African American jurist Sheila Abdus-Salaam, who became the first Muslim woman to serve as a US judge, was found dead in New York’s Hudson river today, April 13.

Showing no signs of trauma, the fully-clothed body of Abdus-Salaam was found floating off Harlem about 1:45 PM local time and pronounced dead on the spot, a police spokesman said.

 

Judge Sheila Abdus-Salaam, left, after being sworn in by the state’s chief judge, Jonathan Lippman, in Albany in 2013. Photo by The Associated Press

 

65-year-old Abdus-Salaam, a native of Washington, DC, became the first African American woman appointed to the court of appeals when the Democratic governor, Andrew Cuomo, named her to the state’s highest court in 2013.

“As the first African American woman to be appointed to the state’s court of appeals, she was a pioneer. Through her writings, her wisdom and her unshakable moral compass, she was a force for good whose legacy will be felt for years to come,” Cuomo said.

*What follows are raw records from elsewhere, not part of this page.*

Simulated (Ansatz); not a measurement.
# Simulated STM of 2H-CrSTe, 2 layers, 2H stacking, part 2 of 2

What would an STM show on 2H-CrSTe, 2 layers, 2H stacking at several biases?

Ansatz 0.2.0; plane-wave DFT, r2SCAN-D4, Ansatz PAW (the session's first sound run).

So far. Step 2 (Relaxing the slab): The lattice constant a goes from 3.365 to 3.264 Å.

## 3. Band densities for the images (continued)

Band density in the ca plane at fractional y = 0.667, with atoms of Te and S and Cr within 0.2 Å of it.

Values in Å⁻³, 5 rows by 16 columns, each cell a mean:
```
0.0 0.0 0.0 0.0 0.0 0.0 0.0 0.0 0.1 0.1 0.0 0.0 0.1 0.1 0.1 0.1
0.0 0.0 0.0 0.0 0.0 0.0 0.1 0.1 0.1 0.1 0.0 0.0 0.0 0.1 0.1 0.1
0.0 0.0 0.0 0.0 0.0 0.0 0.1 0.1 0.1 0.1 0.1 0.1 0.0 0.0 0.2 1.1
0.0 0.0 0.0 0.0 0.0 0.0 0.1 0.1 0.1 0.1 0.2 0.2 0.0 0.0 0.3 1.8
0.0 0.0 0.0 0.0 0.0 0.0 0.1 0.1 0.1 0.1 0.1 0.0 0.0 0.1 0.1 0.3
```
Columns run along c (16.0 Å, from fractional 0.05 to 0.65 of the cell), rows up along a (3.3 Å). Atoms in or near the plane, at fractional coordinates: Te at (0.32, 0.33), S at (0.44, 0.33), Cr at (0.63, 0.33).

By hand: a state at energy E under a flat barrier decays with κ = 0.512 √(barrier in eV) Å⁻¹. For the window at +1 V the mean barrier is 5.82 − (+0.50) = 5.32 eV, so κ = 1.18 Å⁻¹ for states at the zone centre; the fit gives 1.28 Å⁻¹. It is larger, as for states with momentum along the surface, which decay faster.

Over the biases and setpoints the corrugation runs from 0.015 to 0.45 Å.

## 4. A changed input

A graduate of Barnard College and Columbia Law School, Abdus-Salaam started her law career with East Brooklyn Legal Services and served as a New York state assistant attorney general and held a series of judicial posts after being elected to a New York City judgeship in 1991, according to the court of appeals website.

Former chief judge Jonathan Lippman said he knew Abdus-Salaam for many years and her death was “difficult to understand.”

“The court has suffered a terrible blow,” Lippman stated.

Abdus-Salaam had been reported missing from her New York home earlier on Wednesday. Her body will undergo an autopsy as police officers declined to give a speculation on her death and due to her family’s request.